WHAT PRIORITY?

The fallacy of housing scheme and Huduma Namba

There is need to have a critical look at some of these projects and to question the rationale, processes, implementation and logic behind them

In Summary

• There is ample evidence around for all to see that the housing scheme is not a priority, at least not at the moment.

• What is the logic, if any, of sinking billions of shillings into phantom schemes that are not of priority or urgency to the Kenyan population?

A file photo of a housing project in West Park, Nairobi
A file photo of a housing project in West Park, Nairobi
Image: PATRICK VIDIJA

The Jubilee administration, which has metamorphosed into a “handshake government”, recently launched a number of projects, among them the affordable housing scheme, new police reforms/uniforms, and the Huduma Namba.

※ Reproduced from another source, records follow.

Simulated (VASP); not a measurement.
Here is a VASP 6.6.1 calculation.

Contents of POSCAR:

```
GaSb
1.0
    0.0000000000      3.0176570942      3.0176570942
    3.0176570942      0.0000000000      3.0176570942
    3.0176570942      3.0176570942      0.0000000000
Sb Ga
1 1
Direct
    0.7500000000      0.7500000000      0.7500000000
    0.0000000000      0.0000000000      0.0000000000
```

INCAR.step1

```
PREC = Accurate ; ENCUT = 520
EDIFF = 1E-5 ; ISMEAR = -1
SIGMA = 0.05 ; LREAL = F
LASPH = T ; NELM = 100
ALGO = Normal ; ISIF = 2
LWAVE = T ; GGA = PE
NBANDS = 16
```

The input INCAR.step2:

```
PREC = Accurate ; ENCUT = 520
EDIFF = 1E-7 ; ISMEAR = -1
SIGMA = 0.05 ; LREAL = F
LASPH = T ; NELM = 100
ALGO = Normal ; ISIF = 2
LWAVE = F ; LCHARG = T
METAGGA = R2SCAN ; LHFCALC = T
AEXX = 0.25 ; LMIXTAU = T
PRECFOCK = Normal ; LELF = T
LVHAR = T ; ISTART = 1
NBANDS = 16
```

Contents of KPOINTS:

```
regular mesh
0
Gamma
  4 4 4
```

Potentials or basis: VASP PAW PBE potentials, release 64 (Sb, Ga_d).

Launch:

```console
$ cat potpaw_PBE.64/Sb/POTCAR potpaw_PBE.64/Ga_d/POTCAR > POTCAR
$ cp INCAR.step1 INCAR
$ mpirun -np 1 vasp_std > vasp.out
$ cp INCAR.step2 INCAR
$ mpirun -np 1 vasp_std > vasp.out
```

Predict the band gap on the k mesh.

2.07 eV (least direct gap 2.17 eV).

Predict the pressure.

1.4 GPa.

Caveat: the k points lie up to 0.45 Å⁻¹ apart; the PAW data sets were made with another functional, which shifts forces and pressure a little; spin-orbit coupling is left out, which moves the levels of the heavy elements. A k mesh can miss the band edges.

In its first term, it had the school laptops-cum-tablets, Galana Kulalu, and the SGR, just to mention a few.

There is a need to have a critical look at some of these projects and to question the rationale, processes, implementation and logic and or fallacious arguments behind the said programmes.

 

There has been public outcry following revelations that a lottery system will be applied to determine who will be eligible to own or be allocated a house in the housing programme.

The government intends to compulsorily levy and or deduct 1.5 per cent of employees’ basic salaries, while employers are required to pay an equal amount to match their employees’ contributions every month payable to KRA.

The idea we are told is for the government to construct 500,000 houses in the next three years against the three million salaried employees.

 

It remains unknown what informed this housing concept and there exists no clear blueprint, policy or legal framework governing this scheme to date.

The housing levy amounts to another tax burden on the already overburdened Kenyans. Kenyans have not been told why who, where and how the housing scheme is a priority, and what this implementation process shall be administered.

There is ample evidence around for all to see that the housing scheme is not a priority, at least not at the moment.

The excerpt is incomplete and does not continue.